Modernizing the Access to Information Act

Between elections, what tools can Canadians use to hold their federal government to account?

by Aaron Wudrick, Federal Director

Canadian Taxpayers Federation


One important tool is the Access to Information Act. You may not have heard of it, but it’s a vitally important law that lets any Canadian request information about what the government is doing, including just what our tax dollars are being spent on, and by whom. And even more importantly, it creates a legal responsibility for the government to provide the information.

In March, Canada’s Information Commissioner released a special report containing 85 recommendations to update the Act. The current law has been in place since 1982 and without major reform since, in spite of the fact that as the Commissioner puts it, “much has changed within government since that time, including how the government is organized, how decisions are made and how information is generated, collected, stored, managed and shared.” So it only makes sense that this law be adapted for the realities of the 21st century.

The first big recommendation is extending the Act; currently, many parts of government are not even covered. Some, like the House of Commons and Senate, are familiar to Canadians. Others, such as the Commissioner for Federal Judicial Affairs, are virtually unknown – even though their budget is over $500 million. Other entities that are partly arms-length from the government, such as Canada Health Infoway (which has received more than $2 billion in federal government funding since 2001), are also not covered by the Act.

There’s no good reason why these taxpayer-funded bodies are not covered. There’s little point in a transparency law that doesn’t follow much of the money in the first place.

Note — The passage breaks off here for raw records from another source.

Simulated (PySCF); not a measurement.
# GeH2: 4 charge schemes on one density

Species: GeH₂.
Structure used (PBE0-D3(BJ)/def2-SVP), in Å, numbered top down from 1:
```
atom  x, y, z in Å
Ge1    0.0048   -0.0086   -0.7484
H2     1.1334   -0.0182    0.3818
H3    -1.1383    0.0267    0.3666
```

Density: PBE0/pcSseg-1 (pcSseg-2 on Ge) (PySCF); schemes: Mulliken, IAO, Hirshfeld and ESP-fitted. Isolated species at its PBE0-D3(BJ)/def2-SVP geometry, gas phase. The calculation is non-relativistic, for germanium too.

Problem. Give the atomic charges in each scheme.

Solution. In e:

In terms of the type of information released, another important recommendation would require the government to provide data in an “open, reuseable and accessible format.” The Canadian Taxpayers Federation (CTF) has on many occasions requested information, only to receive boxes of blurry, photocopied documents, which were obviously printed off from a program like Excel. This is a pointless waste of everyone’s time, money and paper; in 2015, there’s simply no reason most data can’t be supplied electronically.

Perhaps most importantly, the Commissioner suggests that when grants or loans are given to third parties – referred to in some circles as “subsidies” or “corporate welfare,” that the recipients not be permitted to withhold information about repayment. Under the current rules, many large corporations claim “commercial sensitivity” as a reason not to release details. To take just a single example of dozens, consider Mitel Networks of Ottawa, which received $60 million from the government in 2002. To this day, the company has refused to let the government disclose any information about repayment of that loan (if there has been any repayment). This needs to change.

In addition, the Commissioner recommends that government proactively publish information about all grants and loans given by government, including the status of repayment and compliance with any terms – rather than forcing Canadians to request the information first. When governments spend money, the default position should be to account for it.

Not every recommendation in the Commissioner’s report is a slam-dunk: opening the request system up to people outside of Canada, for example, seems unnecessary. But on balance, many would be big improvements.

It may not be the sexiest political issue during an election year, but transparent and accountable government is extremely important in any democratic society. With her report, the Information Commissioner has drawn attention to some of the defects of our current Access to Information Act. The government would be well advised to take action on many of its recommendations.